On February 28, 1949, the Board of Directors of the Federal Reserve Bank of San Francisco authorizes the construction of a building for the bank's Seattle branch. The branch had occupied leased quarters since its establishment in 1917. By authorizing the building of a permanent home for the branch, the bank indicates its confidence in Seattle's future as a financial center for the northern portion of the Twelfth Federal Reserve District.
The Federal Reserve Bank of San Francisco, formed in 1914, served the Twelfth Federal Reserve District, which encompassed nine Western states. Its territory covered about one-third of the land area of the United States. In order to better serve its far-flung territory, the bank opened branch offices in Seattle, Spokane, and Portland in 1917. The Spokane branch closed in 1938, but Seattle and Portland, along with branches established later in Salt Lake City, Los Angeles, and Phoenix, still operate in 2008.
The Seattle branch handled currency, processed checks, sold Treasury bonds, and made loans to banks in the northern portion of the Twelfth District. During wartime it helped local industries meet increased demand by providing loans to local banks, which then provided financing to those industries. In some cases the bank guaranteed loans made by banks to defense industries.
For its first three decades, the branch occupied leased quarters in downtown Seattle. When its operations outgrew its quarters in the Baillargeon Building in the late 1940s, the bank's board of directors decided to construct a permanent home for the branch at the corner of 2nd Avenue and Madison Street.
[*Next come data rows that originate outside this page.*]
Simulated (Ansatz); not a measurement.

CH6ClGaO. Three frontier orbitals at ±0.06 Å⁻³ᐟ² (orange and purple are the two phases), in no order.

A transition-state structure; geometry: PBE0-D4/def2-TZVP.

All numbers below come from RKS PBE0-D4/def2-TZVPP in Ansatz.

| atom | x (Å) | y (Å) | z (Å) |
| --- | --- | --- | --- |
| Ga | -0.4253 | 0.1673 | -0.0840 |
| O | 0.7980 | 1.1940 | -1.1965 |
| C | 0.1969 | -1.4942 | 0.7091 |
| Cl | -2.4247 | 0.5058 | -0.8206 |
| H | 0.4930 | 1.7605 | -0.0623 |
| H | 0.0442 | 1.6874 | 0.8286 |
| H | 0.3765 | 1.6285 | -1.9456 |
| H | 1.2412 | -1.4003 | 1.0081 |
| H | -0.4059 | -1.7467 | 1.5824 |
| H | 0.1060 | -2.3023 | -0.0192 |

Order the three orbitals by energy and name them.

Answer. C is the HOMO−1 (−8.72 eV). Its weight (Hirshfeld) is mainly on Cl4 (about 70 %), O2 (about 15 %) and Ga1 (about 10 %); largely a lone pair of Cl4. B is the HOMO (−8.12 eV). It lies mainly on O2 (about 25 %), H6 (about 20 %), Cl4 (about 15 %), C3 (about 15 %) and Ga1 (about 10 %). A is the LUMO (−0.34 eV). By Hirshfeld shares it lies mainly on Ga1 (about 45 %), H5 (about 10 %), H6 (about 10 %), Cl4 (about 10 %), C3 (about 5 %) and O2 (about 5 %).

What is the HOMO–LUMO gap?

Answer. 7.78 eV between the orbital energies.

By authorizing a building in Seattle, the board of directors expressed their confidence in Seattle's position as a regional financial center. At the dedication ceremony for the building in April 1950, C. E. Earhart, the president of the board of directors in San Francisco, said the building was a, "testimony to the system's belief in the future of the Pacific Northwest" ("New Building is Dedicated").
The building housed the branch for more than half of a century, until operations were moved to a new building in Renton in 2008.